Create Jobs, Not More Cozy Benefits that Create Dependency

By Alex Gonzalez

A new statistic by the Department of Labor  shows that Latinos are coming back into the Labor Market in large numbers more so than other groups. The Labor Department figures show that of the 2.3 million jobs added to the economy last year, 1.4 million, or 60 percent, were filled by Latinos. The sectors where they gained a large share of the jobs included hotels, food services, healthcare and manufacturing.  But, though this is good news for Latino immigrants–who lack the safety net of  unemployment benefits but   have found jobs in the service industries–the study shows that more Americans are becoming comfortable with hefty 98-weeks of unemployment benefits, and thus, find themselves relying more on the government for services.

If we take into consideration that in 2007-09, Latinos workers were hurt by the recession because by 2005  the housing bust has forced many of Latinos  into construction sites.  Most of these jobs were in California, Nevada, Arizona and Florida.  Similarly, relying significantly on lower-wage jobs to fuel growth, Texas has drawn from a large, relatively cheap labor pool that included large numbers of legal and illegal immigrants. In fact, illegal immigrants have taken jobs in many of the industries central to the Texas’ economic boom, such as home construction, agriculture and the service industry. Illegal and legal immigrants make up about 20 percent of the state’s total workforce, according to the U.S. Census Bureau. In fact, the Pew Hispanic Center estimates that 8 percent of Texas’ total workforce was made up of illegal immigrants as of 2008. But in state where the housing bubble burst, Hispanic lost many these  of jobs.

When the recession hit, all of the jobs that went to Hispanics immigrants in the construction industry, felt by 60%, suggesting that unemployment among immigrant working in the housing bubble was widespread.   A 2010 Congressional report found that the recession had hit especially hard in industries like construction and manufacturing,  that employed a high percentage of Hispanics, and were in parts of the country with large Hispanic communities, like California, Nevada and Florida. “Hispanic unemployment was been driven by geography and sector”.  However, this geography, and sector,  were the same  hit the most during the recession.

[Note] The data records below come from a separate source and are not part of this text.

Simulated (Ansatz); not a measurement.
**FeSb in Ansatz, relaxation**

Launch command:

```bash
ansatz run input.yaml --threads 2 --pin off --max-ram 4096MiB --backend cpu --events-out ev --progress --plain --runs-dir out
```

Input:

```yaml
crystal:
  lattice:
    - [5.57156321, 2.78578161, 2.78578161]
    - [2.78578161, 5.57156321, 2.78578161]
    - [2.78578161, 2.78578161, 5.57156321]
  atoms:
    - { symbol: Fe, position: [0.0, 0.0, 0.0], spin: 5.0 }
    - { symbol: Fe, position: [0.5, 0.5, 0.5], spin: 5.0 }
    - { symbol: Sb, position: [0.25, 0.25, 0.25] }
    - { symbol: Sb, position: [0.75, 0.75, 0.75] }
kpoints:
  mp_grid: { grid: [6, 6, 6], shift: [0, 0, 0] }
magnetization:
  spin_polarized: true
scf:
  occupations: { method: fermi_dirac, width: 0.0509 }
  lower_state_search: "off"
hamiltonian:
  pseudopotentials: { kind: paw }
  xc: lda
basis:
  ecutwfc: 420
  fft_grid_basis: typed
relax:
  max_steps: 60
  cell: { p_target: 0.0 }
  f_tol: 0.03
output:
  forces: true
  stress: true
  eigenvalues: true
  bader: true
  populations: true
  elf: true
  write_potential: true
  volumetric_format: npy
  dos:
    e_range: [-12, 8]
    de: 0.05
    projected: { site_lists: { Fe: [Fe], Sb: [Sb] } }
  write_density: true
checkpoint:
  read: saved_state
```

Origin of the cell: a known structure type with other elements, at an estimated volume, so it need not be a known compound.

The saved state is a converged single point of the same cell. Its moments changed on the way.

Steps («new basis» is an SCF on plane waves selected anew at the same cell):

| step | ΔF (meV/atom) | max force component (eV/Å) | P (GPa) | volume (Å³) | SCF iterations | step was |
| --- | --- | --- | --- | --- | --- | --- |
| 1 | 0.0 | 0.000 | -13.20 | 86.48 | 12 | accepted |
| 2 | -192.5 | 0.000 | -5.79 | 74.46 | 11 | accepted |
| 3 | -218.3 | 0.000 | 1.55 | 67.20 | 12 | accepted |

When the housing industry was booming, immigrant workers  had a better shot at building a middle-class life. At the start of the recession in late 2007, the Hispanic unemployment rate was 6.3% nationwide and 6.4% in California, where more than 14 million of the nation’s 50.5 million Latinos live. As the economy worsened, the jobless rate for Hispanics hit a peak in November 2010 at 13.1% nationally and 14.7% in California. Since then, those rates have fallen to 10.5% and 13.8%, respectively.

Today, the construction industry remains weak, but other sectors in which Latinos have a relatively large share of jobs — hotels, food services, healthcare and manufacturing, for example — are seeing more robust job growth.  There are other reasons, experts say, why Latinos are doing better than some other groups. For one thing, they might be more willing to take low-wage, temporary jobs. And they tend to be more mobile, willing to move from one county to another to get a job. Additionally, Hispanics are more likely to live in concentrated areas where housing values declined more sharply, contributing to further wealth reductions, The Pew says. Therefore, the new labor trend may suggest that those Latinos finding jobs are immigrants worker willing to take temporary and low-wages jobs. Essentially, these are the workers with no safety net of unemployment, such a as 98 weeks of benefits, or those immigrant that have made the transition from construction to service jobs.

According to study by the Labor Department, while Latinos make up only 15% of the country’s workforce, they have racked up half the employment gains posted since the economy began adding jobs in early 2010.  They are taking jobs in the service industries until the job picture improves and the housing market rebounds.  Moreover,  some of the decline in Latino unemployment reflects the fact that many discouraged workers have stopped looking for jobs.  As with other temporary workers, some Latinos may find that short-term jobs are a path to full-time work. But for many others, low-wage, temporary jobs do not offer much opportunity for advancement.

Also, this new labor trend wasn’t occurring simply because Latinos have a large percentage of younger workers, but also because many Latinos loss assets.  According to Pew Center, household wealth of Latinos, on average, fell more sharply than for whites or blacks from 2005 to 2009, and the ethnic group’s poverty rate from 2006 to 2010 increased more than for any other group. As result, that people who loss assets and have no unemployment benefits—immigrants with no safety net–are the ones looking for any jobs available.  Conversely, this trend also show that many Americans have become comfortable with hefty unemployment benefits and have stopped looking for jobs.  And as Sen. Paul Ryan argues, these dependency polices are only creating a culture of dependency.


 According the  Paul Ryan’s plan Road Map to Prosperity, it is vital that workers move away from a culture of government dependency because the demographic realignment is not a temporary phenomenon.  It is associated solely with the retirement of the baby boomers, and it is more than a problem just for Social Security or Federal Government spending: it poses a challenge to the economy to generate sufficient resources to support the income and health needs of a growing population of retirees. Long-term economic growth depends on two factors: employment growth and productivity growth.

But employment growth is tied to an expanding labor force, which under current projections is expected to decline. The combination of demographic and benefit patterns will drive total Social Security spending to unprecedented levels:

Therefore , while the unemployment number for  Latinos is improving because they are willing to take low-wages jobs, lost wealth, and are younger than other groups,  the untold fact is that with this US Labor statistic  numbers is that more Americans are becoming dependent on the government for a paycheck; thus, they are not willing to take temporary jobs. But too many Americans are dependent on government for jobs, and are voting Democrat so as to keep extending unemployment benefits — the timeframe is now up to 92 weeks, or almost two years.  So what incentive is there for the unemployed to aggressively pursue a job when they know they can wait and receive a check for two years?  . And,  if Paul Ryan is correct, and this labor trend and sense of entitlements continues, within a generation, we won’t be able to make our federal obligation on entitlements, or the military.